A U.S. soldier secures a street in the Abu Sheer neighborhood in southern Baghdad

There is an old Arabic proverb: "My brother and I against my cousin, but my cousin and I against the stranger." It didn't hold true in Iraq for long. Three years after the 2003 U.S. invasion, Sunni brothers and their Shi'ite cousins were slaughtering one another while also fighting against the American stranger. The U.S. is now winding down its mission and preparing to withdraw, but has Iraq's family feud been settled?

While lingering violence in Mosul and Diyala province remains a challenge, the real battle — the one that will define what kind of Iraq emerges as the U.S. withdraws its troops in the next two years — has barely begun. The fundamental problems are many; they are intrasectarian, regional and local, Arab vs. Kurd. On the sixth anniversary of the invasion, Iraq seems to have moved away from all-out war into a more complicated set of realities — where both politics and violence are part of the equation, where the answers to the many what-ifs of its future hold both promise and peril. (See a month-by-month history of the Iraq conflict.)

Prime Minister Nouri al-Maliki's repeated calls to amend the constitution to strengthen the powers of the central government in Baghdad at the expense of Iraq's 18 provinces — including the semiautonomous three-province Kurdish region in the north — have faced fierce pushback from his Kurdish allies, some of whom have called him "the new Saddam." That schism is bound to widen in the coming months, when the U.N. issues its findings over the disputed oil-rich northern city of Kirkuk, which Kurds claim as their "Jerusalem" but which Arabs are loath to let go of. (See a TIME photographer's record of the Iraq war.)

Legislation to regulate the country's rich oil resources and distribute its wealth has been stalled in parliament for two years due to Arab-Kurd feuds. Meanwhile, competition is heating up among the country's varied religious and ethnic groups for power, influence and resources — and within those groups as well.

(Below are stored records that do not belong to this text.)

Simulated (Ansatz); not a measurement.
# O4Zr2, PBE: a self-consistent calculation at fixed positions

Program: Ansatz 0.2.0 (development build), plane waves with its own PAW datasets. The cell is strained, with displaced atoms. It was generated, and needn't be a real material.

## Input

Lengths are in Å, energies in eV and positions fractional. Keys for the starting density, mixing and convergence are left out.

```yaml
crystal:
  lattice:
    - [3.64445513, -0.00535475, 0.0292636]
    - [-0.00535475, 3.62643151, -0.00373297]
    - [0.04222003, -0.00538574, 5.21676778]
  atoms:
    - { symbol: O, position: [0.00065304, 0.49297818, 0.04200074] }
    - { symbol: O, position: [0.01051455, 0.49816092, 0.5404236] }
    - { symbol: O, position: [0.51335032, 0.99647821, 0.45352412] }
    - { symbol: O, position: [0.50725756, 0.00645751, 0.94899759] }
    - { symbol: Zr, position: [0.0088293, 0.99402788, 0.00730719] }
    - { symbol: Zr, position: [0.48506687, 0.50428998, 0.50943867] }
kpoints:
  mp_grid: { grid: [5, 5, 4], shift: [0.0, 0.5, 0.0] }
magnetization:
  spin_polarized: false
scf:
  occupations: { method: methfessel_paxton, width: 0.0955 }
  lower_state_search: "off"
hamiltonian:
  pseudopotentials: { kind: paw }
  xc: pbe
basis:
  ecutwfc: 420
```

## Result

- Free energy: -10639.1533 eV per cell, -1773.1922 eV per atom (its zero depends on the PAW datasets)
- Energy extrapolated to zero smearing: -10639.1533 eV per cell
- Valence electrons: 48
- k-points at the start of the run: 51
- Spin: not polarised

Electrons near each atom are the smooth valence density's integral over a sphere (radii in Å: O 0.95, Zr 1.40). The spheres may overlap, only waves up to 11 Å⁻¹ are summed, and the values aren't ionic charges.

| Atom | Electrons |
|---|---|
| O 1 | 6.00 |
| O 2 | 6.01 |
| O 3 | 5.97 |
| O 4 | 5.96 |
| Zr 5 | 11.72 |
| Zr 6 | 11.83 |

Some people suggest that Iraq's various rival factions are just lying low, waiting for the Americans to depart before renewing their armed struggles against one another. There has long been rivalry among Shi'ite parties for supremacy within their community as well as a parallel intra-Sunni battle. Elections are now playing a role in this political drama. January's provincial polls, for example, dealt a devastating blow to religious and federalist-minded parties like the Shi'ite Supreme Islamic Iraqi Council. They were firmly repudiated in favor of secular, nationalist groups. But will this resurgent nationalism carry through to the more important parliamentary elections slated for December? And if so, what will a reordered Iraqi political scene mean for future U.S. ties to Iraq? Will sharpened intrasectarian battles be fought at the ballot box or on the streets?

Harder to gauge will be the long-term influence of Iraq's neighbors on the direction of the country. Iraq shares borders with Saudi Arabia, Iran, Syria, Jordan, Turkey and Kuwait. It's a tough — and nosy — neighborhood, populated by regimes jostling for influence among the various internal factions in Iraq. The key issue is Baghdad's ability to cobble together a semblance of national unity that will enable it to fend off its neighbors. The fear is that Iraq will become a new Lebanon, a multisectarian country whose diversity is both its blessing and its curse. Will Iraq's people be able to put the savagery of the past behind them and truly reconcile, or will they, like the Lebanese, keep their suspicions on a low simmer that boils over every once in a while, stoked by regional interests?

In the past few weeks, al-Maliki has issued several calls for national reconciliation, even reaching out to former low-level members of Saddam Hussein's Baath Party, encouraging them to return to mainstream politics. But Iraq isn't a place with short memories. Reconciliation is difficult in a land where the 1,400-year-old Shi'ite-Sunni schism is still very much alive. Gone are the days when some Iraqi men carried three national identification cards — one listing their name as Omar (a predominantly Sunni name), another as Ali (predominantly Shi'ite) and a third as Ammar (which can be either). Still, few families have trickled back to the homes they fled in areas that witnessed the fiercest sectarian cleansing by Sunni or Shi'ite militias. Can families forgive neighbors who may have directly or indirectly killed their loved ones?

Iraq's tribes may hold one of the keys that will give this place a chance at putting its past behind it. While the tribal dynamic does not extend throughout the country, especially in more urban centers or among Christian communities, much of the fighting came from tribal elements, both Sunni and Shi'ite. Tribal reconciliation is an age-old mechanism for resolving disputes. When the leader of a tribe speaks, if he says he has reconciled with another or with the government, his word is law, and all members of that tribe fall in line. That's why al-Maliki is reaching out to them in a bid to foster national reconciliation. The hope is that when the stranger leaves, Iraq's brothers and cousins will resolve their family feuds the old-fashioned way, through dialogue and deference. The potential is there, but so many questions remain to be answered.